December 30, 2016
You know how some families do that thing where they share their High from the day and their Low from the day? My family does it. But only on nights when I actually cook dinner and make us all sit down together at the table. So about three times a week, if it’s not summer or Spring break or Christmas break….
OK, enough about how we don’t do family dinner as often as we should. My point is, High/Low is a way to celebrate the great moments of the day and commiserate over the bad. A way to just keep in touch with our loves, after being apart all day.
I recently saw a post about a group of church elders gathering to discuss their personal Highs/Lows from the entire year. They laughed and cried and prayed together. How powerful.
I immediately took an honest look back at my 2016 to pinpoint my personal High/Low from the year. I want to share them with you to demonstrate God’s goodness and how He makes beauty from the ashes.
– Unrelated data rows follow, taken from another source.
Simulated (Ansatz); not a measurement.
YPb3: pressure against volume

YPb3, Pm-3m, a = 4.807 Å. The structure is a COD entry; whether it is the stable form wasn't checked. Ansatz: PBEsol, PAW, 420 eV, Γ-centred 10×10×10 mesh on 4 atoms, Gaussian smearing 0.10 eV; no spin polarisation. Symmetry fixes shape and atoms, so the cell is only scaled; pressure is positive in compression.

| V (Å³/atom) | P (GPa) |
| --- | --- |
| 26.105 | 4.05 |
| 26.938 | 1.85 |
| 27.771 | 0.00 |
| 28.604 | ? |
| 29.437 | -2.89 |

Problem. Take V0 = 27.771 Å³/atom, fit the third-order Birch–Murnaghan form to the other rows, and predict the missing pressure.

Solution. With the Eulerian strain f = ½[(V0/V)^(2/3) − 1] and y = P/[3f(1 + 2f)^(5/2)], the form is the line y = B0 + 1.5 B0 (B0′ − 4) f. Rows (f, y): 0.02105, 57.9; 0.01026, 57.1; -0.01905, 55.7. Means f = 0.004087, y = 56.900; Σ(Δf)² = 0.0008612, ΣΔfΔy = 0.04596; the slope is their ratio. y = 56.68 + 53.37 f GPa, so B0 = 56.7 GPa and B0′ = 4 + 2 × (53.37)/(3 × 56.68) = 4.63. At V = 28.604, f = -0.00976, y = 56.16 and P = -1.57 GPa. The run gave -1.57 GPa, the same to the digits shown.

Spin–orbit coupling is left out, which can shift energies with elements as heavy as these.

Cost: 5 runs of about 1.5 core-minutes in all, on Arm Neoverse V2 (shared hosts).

Before I do, I am dying to write about where I am right this moment. I’m looking at the ocean. Sunlight is hitting the waves as they crash into white foam. The grass outside is green. The fire inside is charming. I’m curled up on a striped turquoise couch under my soft lavender blanket, which was a Christmas gift. It’s quiet. My soul has found rest here.
A dear friend gifted us with a two-night stay in an oceanfront condo. It’s the type of gift where saying, “Thank you,” will never feel like enough.
I didn’t bring a laptop or even a pen and paper, but I was dying to write from this setting, so I found some of Isaiah’s discarded drawing paper and a brown colored pencil to get these words down. So I write.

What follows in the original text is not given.